Firearms and the Mentally Ill
Look back to any of the mass-shooting tragedies and, at the heart of the matter, you will find mental illness. By extension, if there is a single gun control-related issue that truly has a majority of support, it would be a measure related to restricting access to and ownership of firearms from certain mentally ill individuals. According to the Associated Press and NORC Center for Public Affairs Research at the University of Chicago: “More than 8 in 10 Americans favor a federal law preventing mentally ill people from purchasing guns,” the AP reported March 23.
Let me back up a step and refer you to the disclaimer in the box on the right.

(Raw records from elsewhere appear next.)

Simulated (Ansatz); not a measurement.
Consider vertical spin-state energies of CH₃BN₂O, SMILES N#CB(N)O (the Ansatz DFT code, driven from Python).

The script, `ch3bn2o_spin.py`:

Now, it would be easy enough to dispute many of the claims and reported statistics made in the AP article, but that is not my point. I would simply be preaching to the choir, as they say. Instead, I would pose my first question, “Where would you draw the line between mental illness where an individual has been evaluated to be a danger to themselves or others, and the right to firearm ownership?”
We can look to Florida’s latest round of gun control laws to see where it drew the lines. For Florida, in the 14-page law that was enacted following the Parkland shooting is a measure to temporarily prevent people “at high risk of harming themselves or others from accessing firearms.” So, that is interesting. It is a restriction. However, due to the word “temporarily” being placed in the language, we can deduce that there must be some limits or path to regaining rights. As always, I am sure the devil is in the details. Again, I ask you, the reader, for your opinion on this. Do, or would you, support such a law?
Pitfalls and Consequences
Next, drilling a little deeper but still along the same lines, how exactly is it determined (before an event) that a person is a danger to themselves or others? Is this by their own admission or a culmination of events or behaviors? What is the danger of a mental health professional with an agenda, or the government, going overboard and using such laws as a back door to gun control? After all, not so long ago under the Obama Administration, there were threats to the gun rights of individuals collecting government services.
Then there is the question of whether such policies would cause those who would otherwise seek treatment to shy away from it due to a fear of losing their Second Amendment rights. So I’ll pose the question, “If the person is able to recognize their problems to the extent that they voluntarily reach out for help, should they still be precluded from firearm ownership or possession, or should a voluntary temporary surrender be all that is necessary?”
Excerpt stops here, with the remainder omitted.